How to be Minimally Redundant (or “A Splitting Headache”)

Richard

June 11, 2013

I’ve recently been investigating the command-line utility zfec, which is a lot like the UNIX “split” utility, except, using a technique called erasure coding, you can choose to split your file into M pieces, any K of which are enough to recreate the file using the complimentary [sic] zunfec command.

Concrete example: a 100K file can be split into 10 (or more) pieces, each just over 25K long, and zunfec can recreate the original from any 4 of them.

Any 4. You might expect this to incur a lot of overhead in each piece, but it turns out it’s just a header of four bytes or less. Pretty much the same as cutting the file into pieces.

This amazed me. How could this possibly work? How can you split data into M pieces so that any K of them is enough to reconstruct them? Linear algebra to the rescue!

Suppose we want to encode a twelve-character text string into a bunch of arrays, each with four values, any three of which are sufficient to reconstruct the original. Let’s use the string “Lovefromdawn.” Here’s what you do:

$$ \begin{bmatrix} 1 & 1 & 1 \\ 1 & 2 & 4 \\ 1 & 3 & 9 \\ 1 & 4 & 16 \\ 1 & 5 & 25 \\ \vdots & \vdots & \vdots \end{bmatrix} \begin{bmatrix} L & o & v & e \\ f & r & o & m \\ d & a & w & n \end{bmatrix} = \begin{bmatrix} L + f + d & o + r + a & v + o + w & e + m + n \\ L + 2f + 4d & o + 2r + 4a & v + 2o + 4w & e + 2m + 4n \\ L + 3f + 9d & o + 3r + 9a & v + 3o + 9w & e + 3m + 9n \\ L + 4f + 16d & o + 4r + 16a & v + 4o + 16w & e + 4m + 16n \\ L + 5f + 25d & o + 5r + 25a & v + 5o + 25w & e + 5m + 25n \\ \vdots & \vdots & \vdots & \vdots \end{bmatrix} $$

The matrix furthest to the left is a Vandermonde matrix, which is a matrix where each row forms a geometric series starting with 1. A square Vandermonde matrix has the special property that as long as the second column has no repeated elements, the matrix is invertible (and in fact, there is a special algorithm to invert it quickly).
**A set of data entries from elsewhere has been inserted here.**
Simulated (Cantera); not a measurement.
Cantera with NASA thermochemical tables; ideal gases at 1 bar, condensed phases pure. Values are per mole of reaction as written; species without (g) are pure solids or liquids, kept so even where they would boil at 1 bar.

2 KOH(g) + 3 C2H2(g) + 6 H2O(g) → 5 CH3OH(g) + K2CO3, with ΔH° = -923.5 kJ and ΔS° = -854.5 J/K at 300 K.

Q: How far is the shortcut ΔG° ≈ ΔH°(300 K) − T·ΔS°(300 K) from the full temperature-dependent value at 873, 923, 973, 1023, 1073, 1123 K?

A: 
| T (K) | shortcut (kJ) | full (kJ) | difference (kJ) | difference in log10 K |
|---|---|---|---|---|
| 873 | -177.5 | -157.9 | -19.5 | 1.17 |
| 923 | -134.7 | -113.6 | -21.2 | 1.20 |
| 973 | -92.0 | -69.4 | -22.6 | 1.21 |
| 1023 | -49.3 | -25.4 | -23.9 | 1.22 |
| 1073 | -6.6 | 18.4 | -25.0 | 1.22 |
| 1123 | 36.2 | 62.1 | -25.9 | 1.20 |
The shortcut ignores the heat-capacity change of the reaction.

The split pieces correspond to rows of the matrix on the right. Choose any three of them; let’s say row 1, 2 and 4. Once we know what row numbers they are (and this explains the tiny header), we get the following system of equations:

$$ \begin{bmatrix} 1 & 1 & 1 \\ 1 & 2 & 4 \\ 1 & 4 & 16 \end{bmatrix} X = \begin{bmatrix} L + f + d & o + r + a & v + o + w & e + m + n \\ L + 2f + 4d & o + 2r + 4a & v + 2o + 4w & e + 2m + 4n \\ L + 4f + 16d & o + 4r + 16a & v + 4o + 16w & e + 4m + 16n \end{bmatrix} $$

We know the leftmost matrix is invertible, so multiply both sides by the inverse, and we solve for X, recovering “Lovefromdawn”. Wowza!

But wait! One problem remains: if we use standard integer arithmetic, the matrix on the right ends up with a lot of values larger than 255, and we can’t store it in a byte array. That ain’t no good.

Luckily, it turns out that most theorems dealing with matrices and invertibility only assume we are operating over an arbitrary field, a mathematical structure that has addition, a 0, multiplication, a 1, and a reciprocal for every non-0 element.

Abstract algebra to the rescue! (Math seems to rescue computer science a lot.) It turns out that there is a field with 256 elements known as GF(2**8). In this field, 0 is the 0, 1 is the 1 (surprise!), addition is bitwise exclusive-or (so every number is its own additive inverse!), and multiplication is a weird, and seemingly unpredictable beast, that is best calculated by pre-populating a table of logarithms and exponents, then creating a 256×256 array containing the multiplication table (since each number fits in a byte, the whole table only takes 64K).

There are actually lots of ways to define multiplication that still meets the requirements of a field, but we have to pick one by defining what’s called the irreducible polynomial for the field.

Once we operate over this field, all matrix values are guaranteed to be in the range [0, 255], and our method for bytewise encoding and decoding becomes easy.

One more aside: zfec actually piles the 3×3 (well, KxK) identity matrix on top of the Vandermonde matrix, so the first K pieces are exactly what you’d get by cutting the file into K pieces in the obvious way and putting the tiny header in front. Even though our matrix is no longer a Vandermonde matrix, submatrices are still guaranteed to be invertible and it still works.